Scientists from different universities and governmental institutions are collaborating to investigate trends of mercury in the environment in the Grand Bay area. Many different measurements are needed for a better understanding of the origins and physio-chemical cycling of mercury in the atmosphere.
    At the ground based site, investigators from NOAA's Air Resources Laboratory (ARL) collect data for a suite of measurements which include: elemental, fine particle and reactive gaseous mercury RGM); carbon monoxide, NO/NOY, sulfur dioxide, ozone, aerosol black (soot) carbon, and meteorological variables (e.g., wind speed and direction, ambient temperature, relative humidity, etc.). Scientists from Georgia Institute of Technology's EAS department measure ambient bromine and BrO.  Researchers from Florida State University collect aerosols and rain samples which are analyzed for mercury stable isotope ratios. Finally, scientists from the Canaan Valley Institute and University of Maryland (Frostburg) measure the air-surface exchange of elemental mercury and RGM; deposition of total mercury in rainfall events and in dew fall; and RGM using passive sampling technology.

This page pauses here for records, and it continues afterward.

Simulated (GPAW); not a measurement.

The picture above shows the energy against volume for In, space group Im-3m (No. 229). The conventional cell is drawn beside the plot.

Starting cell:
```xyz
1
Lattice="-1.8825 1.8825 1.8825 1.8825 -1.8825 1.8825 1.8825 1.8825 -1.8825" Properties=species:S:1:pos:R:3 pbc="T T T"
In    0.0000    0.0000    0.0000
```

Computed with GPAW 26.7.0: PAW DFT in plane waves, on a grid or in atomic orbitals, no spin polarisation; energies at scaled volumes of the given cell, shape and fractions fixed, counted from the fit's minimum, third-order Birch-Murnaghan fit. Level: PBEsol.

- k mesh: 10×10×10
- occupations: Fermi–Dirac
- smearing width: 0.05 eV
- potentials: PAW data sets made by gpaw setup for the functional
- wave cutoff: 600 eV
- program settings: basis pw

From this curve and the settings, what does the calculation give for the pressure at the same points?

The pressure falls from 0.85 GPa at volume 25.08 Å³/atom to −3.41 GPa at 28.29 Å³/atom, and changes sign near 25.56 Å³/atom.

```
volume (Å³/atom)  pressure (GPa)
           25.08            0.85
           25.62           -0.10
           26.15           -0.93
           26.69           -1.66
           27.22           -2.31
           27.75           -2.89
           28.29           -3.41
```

    Scientists from NOAA/ARL and the University of Miami collaborate with scientists and staff from the University of Tennessee Space Institute to install instrumentation aboard the UTSI Piper Navajo aircraft to measure elemental mercury, ozone, sulfur dioxide, and fine particle loads in the atmosphere. The University of Miami is also deploying coated and uncoated denuder systems for the collection of reactive gaseous mercury and the possible identification of individual RGM species. The Navajo measures a full complement of aircraft systems and atmospheric parameters, including aircraft position, altitude, and attitude; wind speed and direction; temperature; pressure; dew point; and a variety of platform and instrumentation housekeeping signals.